Beer Profile: Ommegang’s Rare Vos

Profile by Ken Carman

I know this brewery well. I visited about ten years ago for one of my first reviews. Half moon shaped; built on the pattern of a Belgian farmhouse, you drive right through the middle of the building to get to the parking lot. Traditional open fermentation tanks and methods, this brewery was built and is owned by the largest importer of Belgian beers. Just south of Cooperstown sitting on the oldest and largest former hop field, back when New York was the largest producer of hops in America.

I suspect by now they have their own hops growing, in planning stage at the time.

Rare Vos; listed by the brewery’s web site as an amber, but considered a Belgian Pale Ale by the BJCP, is a bit untraditional at 6.5 abv. The aroma and taste seems a bit peppery, Millie my wife thought more clove-ish, but I thought pepper. A strong straw in color or pale gold and a tad sweet on the roof of the mouth.

Very deceptive. You would think it a lawnmower beer, but drink more than one of their pint and a half plus bottles and the next day you may feel like the lawnmower ran over you.

How do they get it this high with that low of a body, Belgian white candi sugar? That wouldn’t be that traditional, but it’s about the only way to raise it without kicking up the final gravity this much. Can be done, but other options would not make the quite pleasing quaffe’ that is Rare Vos.

Plenty of head that lasts a while and laces the glass.

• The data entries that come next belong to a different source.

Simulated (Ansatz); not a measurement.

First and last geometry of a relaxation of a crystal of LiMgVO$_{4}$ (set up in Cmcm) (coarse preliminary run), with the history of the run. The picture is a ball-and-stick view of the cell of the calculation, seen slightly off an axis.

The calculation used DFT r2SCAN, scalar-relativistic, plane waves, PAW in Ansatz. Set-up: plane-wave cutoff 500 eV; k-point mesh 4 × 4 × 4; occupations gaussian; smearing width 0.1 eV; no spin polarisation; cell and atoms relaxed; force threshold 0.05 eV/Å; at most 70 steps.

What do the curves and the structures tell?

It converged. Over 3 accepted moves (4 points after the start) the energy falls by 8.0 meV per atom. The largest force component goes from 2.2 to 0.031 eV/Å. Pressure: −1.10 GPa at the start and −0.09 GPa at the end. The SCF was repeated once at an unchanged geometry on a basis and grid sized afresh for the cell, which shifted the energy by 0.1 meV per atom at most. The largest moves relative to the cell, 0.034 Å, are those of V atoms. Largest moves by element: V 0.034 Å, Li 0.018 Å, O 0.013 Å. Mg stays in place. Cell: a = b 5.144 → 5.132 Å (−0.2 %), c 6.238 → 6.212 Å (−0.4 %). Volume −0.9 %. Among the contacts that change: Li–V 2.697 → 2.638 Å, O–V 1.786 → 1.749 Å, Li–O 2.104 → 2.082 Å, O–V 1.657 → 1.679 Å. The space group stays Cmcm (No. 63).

A lot of reviews I have read for Rare Vos use what I consider phony fruit comparisons. They’re not even comparisons really: they come out and claim “grapefruit” or “orange.” But to claim such things distracts from those specialty beers that use such additions. There is a distinct difference in the taste, in my opinion, between actual citrus/fruit additions, and being somewhat fruit like. Rare Vos doesn’t even come close, in my opinion, but that’s a compliment. I wouldn’t even consider it “citrus.” And it deserves the kind of respect that notes such flavors are unique: yeast and/or hop driven: a compliment to the brewer. Actual fruit taste, style-wise, should be considered a defect in this case.

And one thing Rare Vos doesn’t have, style-wise, is a defect when it comes to Belgian style brewing in general, and Belgian Pale Ale specifically.

I recommend it for those who like Belgian Pale’s light, somewhat peppery sense, take on phenols. In most beers from other parts of the globe; other styles of brewing, this would be considered a defect and usually taste terrible. But Belgium brewers know how to take what many consider to have become tainted yeast and make wunderbar.

And “wunderbar” defines Rare Vos quite well.